This book is an attempt to elucidate a type of writing, poet's prose, that, for various reasons, has thus far escaped attention in English. In speaking of a relatively nongeneric form, one cannot rely upon accumulated critical assumptions; thus I take a variety of vantage points in discussing the subject. The term “poet's prose” is a response to the terminological nightmare surrounding nonversified poetry. The more common “prose poem” is unsatisfactory for two reasons: It is an oxymoron aimed at defamiliarizing lyric poetry, and it remains redolent with the atmospheric sentiment of French Symbolism. “Poet's prose” escapes the oxymoron and is proposed as a more encompassing term to cover all (not only lyric) poetry written in sentences and without versification. The term is descriptive instead of normative; it applies to works that are conceived of and read as extensions of poetry rather than as contributions to one of the existing prose genres.
This book considers poet's prose of a single nationality in order to show the relationship of such a problematic form to the poetry around it. I will argue that American poet's prose, rightly understood, has occupied an especially crucial place in American poetry from Emerson's day to the present. To make this argument I engage in close readings of exemplary texts and piece together, during these readings, a critical vocabulary for speaking about poet's prose in general and American poet's prose in particular.
The issues explored in this book first arose for me in the context of the poetry scene in San Francisco in the seventies. As I thought about a second edition, I felt it was important to make this context more explicit by giving a glimpse of the dynamic poetry scene in which I found posed in compelling ways questions that guided the inquiry in this book: questions about modern poetry, about American poetry, and about the place of prose within poetry. My investigation of these issues has, I now recognize, a necessarily circular quality: The contemporary poetry scene posed its questions; I conducted an inquiry into a number of modern, postmodern, and even transcendentalist poets who have conceived of prose as central to their writing of poetry; this inquiry led me to return to the contemporary scene with a clearer appreciation of its aims, antecedents, crises, and accomplishments. What follows in this preface is a brief attempt at historical placement, presenting the inception of this book mostly through the words of poets participating in an informal, cranky, but nonetheless highly provocative debate. Through reading the heated and sometimes partially obscure conversation held among the members of this poetic community, we can sense the urgency and glimpse the issues at stake for the poets who were actively engaged in writing the new poet's prose.
Kindly note that all I have ever done has been the one thing. Pound will say that the improvisations are – etc. etc. twenty, forty years late. On the contrary he's all wet. Their excellence is, in major part, the shifting of category. It is the disjointing process.

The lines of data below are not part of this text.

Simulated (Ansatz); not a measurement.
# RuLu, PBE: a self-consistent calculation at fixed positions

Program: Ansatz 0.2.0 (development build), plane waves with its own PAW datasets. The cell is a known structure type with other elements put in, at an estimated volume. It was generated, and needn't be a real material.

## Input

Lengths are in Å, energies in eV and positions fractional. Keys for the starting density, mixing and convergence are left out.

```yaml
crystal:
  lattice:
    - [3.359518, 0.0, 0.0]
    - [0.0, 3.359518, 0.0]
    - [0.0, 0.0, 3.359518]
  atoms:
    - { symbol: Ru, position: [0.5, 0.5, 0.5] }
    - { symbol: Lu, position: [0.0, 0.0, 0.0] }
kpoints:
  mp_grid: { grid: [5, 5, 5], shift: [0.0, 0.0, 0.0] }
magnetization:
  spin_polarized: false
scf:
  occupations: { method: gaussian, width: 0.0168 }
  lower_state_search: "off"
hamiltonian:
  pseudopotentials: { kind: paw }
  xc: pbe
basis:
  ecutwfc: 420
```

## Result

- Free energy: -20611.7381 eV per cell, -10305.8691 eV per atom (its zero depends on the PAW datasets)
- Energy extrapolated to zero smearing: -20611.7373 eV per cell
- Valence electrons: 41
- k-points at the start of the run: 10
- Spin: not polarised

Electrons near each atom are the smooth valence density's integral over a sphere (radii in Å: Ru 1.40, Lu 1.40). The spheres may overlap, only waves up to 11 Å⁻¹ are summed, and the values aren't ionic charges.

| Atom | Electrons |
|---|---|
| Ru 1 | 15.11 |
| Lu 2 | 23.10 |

Kora in Hell: Improvisations (Boston: Four Seas, 1920) is a unique work for its time and place. For Williams it inaugurated a remarkably fruitful decade of experimentation that is documented in the collection Imaginations (ed. Webster Schott [New York: New Directions, 1970]), which contains Kora in Hell, Spring and All (1923), The Great American Novel (1923), The Descent of Winter (1928), and A Novelette and Other Prose (1932). For American poetry Kora in Hell provided an energetic, attractive, and puzzling model of a native “poet's prose” that has continued to fascinate, especially after it was republished for the first time since 1920 by City Lights (San Francisco) in 1957. The book contains twenty-seven chapters of poet's prose, each consisting normally of three improvisations; following many improvisations is a discursive prose commentary; a long polemical prologue, entitled “The Return of the Sun,” begins the book. Written during World War I, the text is itself at war both with poetry as it has been traditionally conceived and with the expatriate wing of American modernism headed by Ezra Pound. In the prologue Williams attacks Pound and T. S. Eliot (and takes mild swipes at H. D. and Wallace Stevens) while defending the nonexpatriate avant-garde that included Marianne Moore, Walter Arensberg, Maxwell Bodenheim, Alfred Kreymborg, and Robert Brown.
Poet's Prose is the first scholarly work devoted exclusively to American prose poetry and has been recognised as a pioneering study in contemporary American poetry. Many recent American poets have been writing prose; Fredman has set out to determine why and what it means. Three central works of American poets' prose are discussed in detail: William Carlos Williams' Kora in Hell, Robert Creeley's Presences, and John Ashbery's Three Poems. In these chapters, Fredman both demonstrates how to read these difficult works and examines their philosophical seriousness. In a final chapter and a new epilogue, he discusses the newest trends in contemporary poetry, the 'talk poems' of David Antin and the prose of the Language poets, in which poet's prose forms an important aspect of the 'theoretical poetry' now being written.
We are trying with mortal hands to paint a landscape which would be a faithful reproduction of the exquisite and terrible scene that stretches around us.
John Ashbery, Three Poems
In 1972 John Ashbery published a 118-page book of prose, divided into three sections, that he called Three Poems. What is meant by such a gesture? How are we to read a prose text that an American poet conceives of as poetry? The present study is an attempt to pursue that question along two avenues: first, by a detailed reading of Ashbery's text and of two other long works of prose by American poets, William Carlos Williams's Kora in Hell: Improvisations (1920) and Robert Creeley's Presences: A Text for Marisol (1976); and second, by a theoretical and historical consideration of the place of prose works in the canon of American poetry, which includes the latest developments in poet's prose.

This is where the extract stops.